Lawrence Toppman

‘Mission’ impossible to resist

Tom Cruise stars as Ethan Hunt in Paramount Pictures' “Mission: Impossible Rogue Nation.”
Tom Cruise stars as Ethan Hunt in Paramount Pictures' “Mission: Impossible Rogue Nation.” Paramount Pictures

Whatever you think of the much-maligned 2012 film “Jack Reacher,” it introduced Tom Cruise to the work of writer-director Christopher McQuarrie. Three years later, they’ve teamed up again on the best action movie of the summer, “Mission: Impossible – Rogue Nation.”

Like the “Mission: Impossible” TV series, which celebrates its 50th anniversary next year, the movie sets up much of what you’re going to see during a snappy credits sequence. From there, this combination of brains, brawn and technology hardly lets up.

Those of us who still prize McQuarrie’s Oscar-winning script for “The Usual Suspects” know he likes to explain mysteries as he goes along, saving the big reveal for the final reel.

He plays fair with the viewer, except for a ludicrous sequence at the Vienna State Opera. (“Turandot” goes blithely on, despite assassinations and audible hand-to-hand combat in the wings.) And he doesn’t turn this story into a star vehicle for Cruise’s Ethan Hunt, who shares the laurels with others.

Swedish actress Rebecca Ferguson steals the picture as British agent Ilsa Faust, proving Hunt’s equal in cunning and combat and remaining an enigma up to the end. “M:I” veterans Ving Rhames, Jeremy Renner and Simon Pegg all have significant supporting roles, and Alec Baldwin turns up as an MI-hating CIA boss forced to eat his harsh words.

The plot involves The Syndicate, a band of agents initially gathered to defeat evil but now dedicated to sowing terror. I never did understand why villainous Solomon (Sean Harris) changed sides, or how he convinced so many agents to join him – money, I suppose, though I had no idea who supplied it when the government that hired him stopped footing the bills.

That aside, I questioned nothing, enjoyed McQuarrie’s ingenuity in construction, smiled occasionally at the jokes and admired Ferguson’s performance as the most interesting femme fatale in the series.

Yet I quickly stopped waiting for her to have some romantic attachment to Hunt, because he’s not capable of one. At this point, Cruise (a buff 53, showing a few crow’s feet but ideally cast) is playing an unconquerable superman, a megalomaniac willing to risk the lives of countless people because he believes in his own infallibility.

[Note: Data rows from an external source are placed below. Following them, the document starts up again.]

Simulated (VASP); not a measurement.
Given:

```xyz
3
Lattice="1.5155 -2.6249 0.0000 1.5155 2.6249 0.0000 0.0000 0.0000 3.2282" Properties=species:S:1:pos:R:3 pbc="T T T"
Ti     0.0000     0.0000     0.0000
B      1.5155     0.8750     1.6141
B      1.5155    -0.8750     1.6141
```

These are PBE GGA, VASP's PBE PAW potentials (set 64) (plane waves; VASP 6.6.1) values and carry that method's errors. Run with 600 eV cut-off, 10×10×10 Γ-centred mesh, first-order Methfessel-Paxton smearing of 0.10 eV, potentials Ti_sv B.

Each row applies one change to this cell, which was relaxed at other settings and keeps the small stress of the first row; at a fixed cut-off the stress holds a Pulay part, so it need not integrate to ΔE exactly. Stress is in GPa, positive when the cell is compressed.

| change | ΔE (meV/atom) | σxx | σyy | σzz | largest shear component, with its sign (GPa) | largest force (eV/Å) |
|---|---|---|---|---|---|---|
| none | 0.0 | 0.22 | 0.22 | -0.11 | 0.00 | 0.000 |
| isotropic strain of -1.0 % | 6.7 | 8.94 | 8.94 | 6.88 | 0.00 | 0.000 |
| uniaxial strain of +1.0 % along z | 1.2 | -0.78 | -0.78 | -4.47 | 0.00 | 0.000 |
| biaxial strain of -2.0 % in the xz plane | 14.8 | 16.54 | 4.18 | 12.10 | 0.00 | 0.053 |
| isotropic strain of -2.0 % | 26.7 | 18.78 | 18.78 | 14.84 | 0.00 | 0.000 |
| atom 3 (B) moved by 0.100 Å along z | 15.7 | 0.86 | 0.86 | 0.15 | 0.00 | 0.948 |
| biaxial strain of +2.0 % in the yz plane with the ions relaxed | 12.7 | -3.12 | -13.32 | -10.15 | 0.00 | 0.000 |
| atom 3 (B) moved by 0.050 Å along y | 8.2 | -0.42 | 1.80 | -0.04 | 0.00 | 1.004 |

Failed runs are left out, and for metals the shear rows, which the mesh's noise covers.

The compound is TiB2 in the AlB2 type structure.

Baldwin’s character even delivers a monologue about Hunt’s magnificence: He can break any code, disguise himself as anyone else, win any fight, enter any guarded domain. What woman could want such a man for long? It would be like falling in love with a Terminator.

Harris makes an excellent adversary, smart and ruthless and a bit twitchy, He alone takes no part in the stunts; evil geniuses never enjoy getting their hands dirty. (That’s how we know action heroes can defeat them. A guy who can’t take a punch can’t take over a world.)

It’s worth noting that the “M:I” franchise has employed five separate directors over 19 years: Brian De Palma, John Woo, J.J. Abrams, Brad Bird and McQuarrie. It’s time for that to change, and for McQuarrie to keep the chair for the inevitable sixth installment.

Toppman: 704-358-5232

‘Mission Impossible’


STARS: Tom Cruise, Rebecca Ferguson, Simon Pegg, Jeremy Renner, Ving Rhames, Alec Baldwin.

WRITER-DIRECTOR: Christopher McQuarrie.

RUNNING TIME: 131 minutes.

RATING: PG-13 (sequences of action and violence, and brief partial nudity).